The project will allow Elders and Aboriginal LGBTIQA+ young people to connect and discuss how Aboriginal and LGBTIQA+ identities intersect and can be celebrated. 

The pilot facilitated yarning circles between Elders and Aboriginal and Torres Strait Islander LGBTIQA+ youth to film digital resources modelling healthy conversations about sexuality and gender diversity. 

Dr Uink is working alongside Associate Professor Rebecca Bennett, investigator on the project and Pro Vice Chancellor Equity, Diversity and Inclusion at Murdoch, and collaborators to produce an evidence-based toolkit for services wishing to run community-driven interventions to support social emotional wellbeing among Aboriginal and Torres Strait Islander LGBTIQA+ youth. 

The primary objective of Pride Yarns is to co-design, implement, and test an inter-generational support intervention, which facilitates safe and supportive conversations about the intersection culture, sexuality, and gender diversity between Aboriginal and Torres Strait Islander LGBTIQA+ young people and their Elders.   
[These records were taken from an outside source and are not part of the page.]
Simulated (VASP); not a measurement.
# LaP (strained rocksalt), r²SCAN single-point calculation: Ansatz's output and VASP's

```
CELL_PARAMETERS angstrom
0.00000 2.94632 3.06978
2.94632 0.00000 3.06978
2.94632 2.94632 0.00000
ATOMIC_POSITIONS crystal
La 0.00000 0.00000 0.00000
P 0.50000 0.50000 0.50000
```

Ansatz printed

This innovative project will have impact for Aboriginal communities across Australia by demonstrating the feasibility of an intervention that is community-driven and acknowledges the role of Elders in supporting young peoples’ wellbeing. 

Pride Yarns is being led by Aboriginal LGBTIQA+ researchers and Aboriginal researchers along with LGBTIQA+ and non-Aboriginal, non-LGBTIQA+ researchers. The leadership of this research by Aboriginal and LGBTIQA+ community members and researchers is critical.